The Greatest Story Never Told
papamoi wants to mine bitcoins, and badly. In March he started asking around for info on some serious butt-mining hardware, looking for ASIC arrays and “super servers” that would feed his need for unbridled wastefulness. BFL wasn’t shipping, Avalon was only sending out orders in batches, and nobody else was producing comparable hardware, and his search had him running in unfulfilling circles until he found Liquid Nitrogen Overclocking.
Our story’s hero pestered the guys at Liquid Nitrogen Overclocking about building a custom mining server, and they responded that they could build him something that provided 1.7 terahashes of bitcoin-mining waste. Of course, he wanted proof, and they gave him the run-around several times, responding with jargon, claims of NDAs, and even appearing to confuse gigahashes with gigahertz. All the while papamoi has been scouring the BitcoinTalk forums for chips, PCB designers, and other high-performance hardware, to no avail.
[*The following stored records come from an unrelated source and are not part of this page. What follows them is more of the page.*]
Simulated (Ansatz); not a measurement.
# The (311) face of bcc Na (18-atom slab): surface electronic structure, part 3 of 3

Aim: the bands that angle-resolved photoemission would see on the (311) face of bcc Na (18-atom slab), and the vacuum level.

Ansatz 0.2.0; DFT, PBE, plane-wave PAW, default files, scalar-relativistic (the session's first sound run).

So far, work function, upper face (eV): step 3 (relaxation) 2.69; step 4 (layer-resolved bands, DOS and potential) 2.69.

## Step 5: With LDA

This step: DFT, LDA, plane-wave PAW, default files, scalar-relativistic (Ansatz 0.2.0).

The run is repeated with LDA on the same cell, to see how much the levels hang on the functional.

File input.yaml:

Our intrepid hero was put off, but then the Liquid Nitrogen Overclocking team said the magic word: “Google.” Apparently Google has been buying “super servers” from Ed Trice in Philadelphia, instead of major, well-known manufacturers such as Dell, HP, or IBM. Lured in by the promise of amazing Google-caliber hardware, papamoi continued, and was surely happy to find that Google was totally cool with the fellows at Liquid Nitrogen selling some pubbie their exclusively designed servers.
This all, of course, was very time-sensitive, because the required components were nearly out of stock. Eager to have his bitcon-spewing monster machines, papamoi sends $47,220.00 via wire transfer to Trice for not one, but two Google Bitcoin miners or whatever they are. Read through the email chain here, then let that sink in for a moment.
$47,220.00
A month later, in what is surely a surprise and not at all the expected result, nothing at all has been shipped and Ed Trice is non-communicative. At this point papamoi turns to the scam/accusations forum and they begin to try to dig up dirt. Poor papamoi confirms his suspicions (after sending someone nearly fifty thousand dollars) here:
We then learn that Trice is quite a busy scammer, and is not only ripping off gullible buttcoiners, but the chess community as well, along with other random suckers, and that papamoi was warned by those more sensible than himself that this reeks of scam. Bitcoin superstar Matthew N. Wright shows up and divulges some of Trice’s personal details, which are either incorrect or a stolen identity. After much gnashing of teeth, papamoi is finally convinced to actually contact police instead of relying on internet detectives to find and shame a scam artist into never scamming again.
Things continue to get interesting. People who had done work for or with Trice begin posting, explaining how they too had been ripped off, and how Trice is a shrieking egomaniacal sociopath who’s created personas, threatened various people, lied about virtually every aspect of his “business,” and taken out paid newspaper ads designed to look like legit stories.
We’re not done yet, however. Another user appears at the Bitcoin forums with the unlikely handle of philly_cop_41320, and messages papamoi, claiming to be one Randall Smith, a cop in Philadelphia who has taken interest in this ridiculous case. To top it off, a mysterious unnamed businessman is offering a reward of $300,000 for information that leads to Trice’s conviction.
Of course there is no “Randall Smith” working for the Philly PD, and shortly after this is confirmed, “The_Authorities” arrives to attempt to slam Bitcoin (you should leave this to the professionals here at Buttcoin,) insult papamoi and other users, and totally act like he’s not Ed Trice.
And that’s the story so far. papamoi is still out $47,220.00. This is unlikely to change.